Its impossibility is not lost on me. Neither is its foolishness. This desire of mine to dance with all of those who have brought me healing would not necessarily be of benefit to them. Inadvertently, I could be introducing one friend to another whose presence and behaviors bring great discomfort. I’d be imposing on them my dream without asking them theirs. I don’t often contemplate why letting go is so important. When my thoughts are clear enough, though, I think it’s because I believe that I can negotiate myself and others into joy via aggregating my version of heaven and benevolently forcing it onto those whose peace looks (and rightfully so) different.
So, I’ve decided that it’s probably best to vanish the portal and instead voice to these loved ones what they truly mean to me on ample occasions. To tell them I miss them and wish that we could be in the same place while acknowledging (when such things occur) the flourishing I’m experiencing and celebrating theirs as well in our respective places.
Maybe I don’t have to escape such a dream, but I’m embracing the importance of adjusting it to maintain my sanity and advocate for the freedom of others in their staying or leaving, as they let me when I left.
Luh y’all big time,
Ru.
"This stirring discloses itself as a dream to portal all of my loved ones to one spot, wherever I am."
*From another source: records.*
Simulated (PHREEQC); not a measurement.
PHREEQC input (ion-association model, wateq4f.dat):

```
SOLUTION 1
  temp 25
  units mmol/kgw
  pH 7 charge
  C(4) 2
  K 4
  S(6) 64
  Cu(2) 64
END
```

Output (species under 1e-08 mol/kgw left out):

This truly is the dream, isn't it? To have everyone I love around me all the time. When the opportunities arrive, I try to drink deep, even if that draught looks like sitting in silence and simply enjoying one another's presence.
Just checking: "vanish this portal" doesn't mean you're leaving Substack, right?
Also. Definitely you should take Stepping Into the Story. Forget anything I ever said about being old.